The 86th AICS Cafe (Two speakers)
Date and Time: Tue. Mar. 15, 2016, 12:15-13:45
12:00 - 12:15 light meal & coffee break
12:15 - 13:00 AICS Cafe (1)
Niclas Jansson (Complex Phenomena Unified Simulation Research Team)
Presentation Language: English
Presentation Material: English
Lee Jinpil (Programming Environment Research Team)
Presentation Language: Japanese
Presentation Material: Japanese
Place: Workshop room (6th floor) at AICS
*A light meal will be provided in this session. Hope you will enjoy!
Attention:
- You may bring your own lunchbox with lid.
- Foods like Cup noodles are NOT allowed as it is easy to spill.
- Please be seated when eating and make sure the floor doesn't get dirty.
- Please use a trash box.
*This session will be held on Tuesday!
(1) 12:15 - 13:00
Title: Towards large-scale industrial simulations on the K computer
Speaker: Jansson LeifNiclas (Complex Phenomena Unified Simulation Research Team)
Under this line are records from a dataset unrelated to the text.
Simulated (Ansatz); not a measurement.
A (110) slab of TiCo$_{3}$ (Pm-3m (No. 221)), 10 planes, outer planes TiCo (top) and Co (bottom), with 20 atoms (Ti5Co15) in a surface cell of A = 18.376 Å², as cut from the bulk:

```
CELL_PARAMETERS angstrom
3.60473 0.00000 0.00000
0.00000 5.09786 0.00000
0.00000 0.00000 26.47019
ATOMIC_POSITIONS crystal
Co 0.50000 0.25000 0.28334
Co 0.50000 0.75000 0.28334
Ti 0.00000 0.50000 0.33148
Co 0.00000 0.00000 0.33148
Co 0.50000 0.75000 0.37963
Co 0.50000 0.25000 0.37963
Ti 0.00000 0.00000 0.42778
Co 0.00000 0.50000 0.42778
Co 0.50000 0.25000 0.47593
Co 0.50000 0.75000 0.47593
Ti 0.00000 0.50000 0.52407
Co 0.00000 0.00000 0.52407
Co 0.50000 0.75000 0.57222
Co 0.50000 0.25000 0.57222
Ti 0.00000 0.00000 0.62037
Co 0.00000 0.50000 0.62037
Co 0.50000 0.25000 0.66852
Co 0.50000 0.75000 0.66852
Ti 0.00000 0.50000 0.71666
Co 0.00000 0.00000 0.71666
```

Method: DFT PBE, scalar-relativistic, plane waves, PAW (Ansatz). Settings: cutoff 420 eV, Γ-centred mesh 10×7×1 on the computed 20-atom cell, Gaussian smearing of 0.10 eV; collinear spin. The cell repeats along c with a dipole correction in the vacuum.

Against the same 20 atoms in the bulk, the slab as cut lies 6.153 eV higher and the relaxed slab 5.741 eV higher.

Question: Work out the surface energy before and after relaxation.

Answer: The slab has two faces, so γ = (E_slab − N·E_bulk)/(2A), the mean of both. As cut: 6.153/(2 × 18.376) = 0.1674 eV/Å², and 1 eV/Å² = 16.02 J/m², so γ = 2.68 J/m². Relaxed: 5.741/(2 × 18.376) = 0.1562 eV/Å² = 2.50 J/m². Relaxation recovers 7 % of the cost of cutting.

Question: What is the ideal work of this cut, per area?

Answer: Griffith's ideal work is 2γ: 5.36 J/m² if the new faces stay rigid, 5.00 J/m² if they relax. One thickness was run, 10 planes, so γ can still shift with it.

We present our work on developing a unified simulation framework for efficient computation of time resolved approximations for complex industrial flow problems. To address the challenges of modern and emerging supercomputers, efficient data structures and communication patterns are needed. Here, we use a Cartesian grid together with a Lagrangian based immersed boundary method to accurately capture moving, complex geometries. The asymmetric workload of the immersed boundary is balanced by a predictive dynamic load balancer, and a multithreaded halo-exchange algorithm is employed to efficiently overlap communication with computations. Our work also concerns efficient methods for handling the large amount of data produced by large-scale flow simulations, such as scalable parallel I/O, data compression and in-situ processing.
(2) 13:00 - 13:45
Title: Research on PGAS Runtime on Multi-core Clusters
Speaker: Lee Jinpil (Programming Environment Research Team)
Current trends in processor architecture is increasing the number of cores. Modern CPUs now have 2~16 cores and the Intel Xeon Phi coprocessor has more than 60 cores with 4 hardware threads. This trends force the user to describe fined-grained task-parallelism to exploit lots of cores within a chip. The current programming models in High Performance Computing area lack the ability of describing fine-grained tasking. Combining them with thread-level programming model such as OpenMP is not sufficient because task dependency requires data movement which may cause inter-node communication. The aim of the research is to design and implement programming interface for fine-grain task-parallelism in a PGAS language, named XcalableMP. XcalableMP supports data-parallelism among nodes by describing directives to the serial code. The extended task syntax may include inter-node communication to data exchange between tasks as well as execution dependencies among tasks. The presentation will show the prototype implementation of task-parallelism and performance evaluation of the task parallelism in the XcalableMP framework.